The fleet of Mi-17s has recently been expanded with the arrival of two newly built Mi-17-V5s. These two helicopters were delivered by ship and accepted by the SLAF on 4 July 2006. The Mi-17-V5 is built by the Kazan Helicopter Plant JSC located in Kazan. The V5 features a new "dolphin-style" nose and a flat rear fuselage ramp for easier access. It is fitted with two more powerful TV3-117VM engines with an enhanced auxiliary power unit and it has an extra port door on the starboard side.



The SLAF front line
An LTTE attack on a Sri Lanka Army unit in 1983 is seen as the start of the conflict for which a solution now seems further away then ever before. Despite the turbulent years that followed 1983, it would take almost a decade before the air force of Sri Lanka received some fire-power. In 1991 it received two Shenyang FT-5s, a Guizhou FT-7 and four Chengdu F-7BS's from China. The aircraft were assigned to No. 5 Jet Squadron. This unit was created on 1 February 1991 and stationed at Katunayake Air Base, north of Colombo.
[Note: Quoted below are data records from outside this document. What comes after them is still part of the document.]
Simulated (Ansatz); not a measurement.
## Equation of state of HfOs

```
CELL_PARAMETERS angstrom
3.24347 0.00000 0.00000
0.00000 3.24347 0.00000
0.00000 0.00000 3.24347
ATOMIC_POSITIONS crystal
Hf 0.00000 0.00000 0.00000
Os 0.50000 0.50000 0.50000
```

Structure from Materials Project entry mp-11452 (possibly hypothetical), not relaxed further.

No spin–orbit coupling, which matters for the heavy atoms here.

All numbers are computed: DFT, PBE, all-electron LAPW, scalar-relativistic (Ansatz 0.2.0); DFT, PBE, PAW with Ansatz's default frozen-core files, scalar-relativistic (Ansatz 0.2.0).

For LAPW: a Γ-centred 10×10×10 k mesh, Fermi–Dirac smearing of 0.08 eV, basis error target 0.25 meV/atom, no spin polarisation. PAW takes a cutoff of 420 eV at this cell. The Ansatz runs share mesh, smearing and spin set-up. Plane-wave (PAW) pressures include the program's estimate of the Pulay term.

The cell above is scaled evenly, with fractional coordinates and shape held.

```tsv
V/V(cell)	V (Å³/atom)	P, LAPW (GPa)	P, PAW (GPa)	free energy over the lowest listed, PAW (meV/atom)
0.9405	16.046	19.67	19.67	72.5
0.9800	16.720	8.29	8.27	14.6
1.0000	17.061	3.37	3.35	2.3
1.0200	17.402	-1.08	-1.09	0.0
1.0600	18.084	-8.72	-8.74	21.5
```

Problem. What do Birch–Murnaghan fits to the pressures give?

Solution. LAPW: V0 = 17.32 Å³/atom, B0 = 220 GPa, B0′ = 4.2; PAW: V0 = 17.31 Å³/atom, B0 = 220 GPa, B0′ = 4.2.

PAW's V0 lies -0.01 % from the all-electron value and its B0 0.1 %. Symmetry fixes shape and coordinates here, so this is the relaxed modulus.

Until the arrival of the IAI Kfir in 1996 the F-7s formed the backbone of the Sri Lanka Air Force. After the arrival of the Kfir the F(T)-7s were primary used for the conversion of pilots. Due to the limited number of available aircraft and the high demand for them, the aircraft reached the end of their service lives quickly. By the end of the nineties the aircraft where kept on the ground awaiting overhaul. Negotiations between the governments of Sri Lanka and Pakistan started and lead to an agreement to overhaul the aircraft (three F-7BSs, the FT-7 and two FT-5s) in Pakistan by the Pakistan Aeronautical Complex (PAC). The first aircraft were shipped to Pakistan in March 2003 and the first ones arrived back in Sri Lanka in September 2004. All the aircraft were official handed over by the Chief-of-Staff of the Pakistan Air Force; Air Chief Marshal Kaleem Saadat on 10 March 2005. The service life after the overhaul will be 500 hours or 5 years for the FT-5s and 800 hours or eight years for F(T)-7s. After being grounded for almost five years, the F-7s are now again used alongside the Kfirs in the ground-attack role. They also have the secondary task of air-defense. Since aerial surveillance confirmed that the LTTE managed to smuggle a light-aircraft into the country, an attack from the air could no longer be ignored. The introduction of improved air-defense systems became a priority and lead to the acquisition of air-defense radars. It is believed that one of the first targets for the SLAF since the fighting flared up in April 2006, was an airstrip and possibly the aircraft that were used by the LTTE.



Since the introduction of the type in 1996 the Kfir forms the backbone of the SLAF. When a suicide attack, believed to be staged by the LTTE, almost killed the Commander of the Sri Lanka Army last April, the Sri Lankan government decided not to tolerate the ever increasing violations of the peace agreement any longer. On 25 April 2006 Kfir's belonging to No. 10 Fighter Squadron attacked LTTE positions near Muthur not far from Trincomalee. This were the first attacks after four years of relative peace.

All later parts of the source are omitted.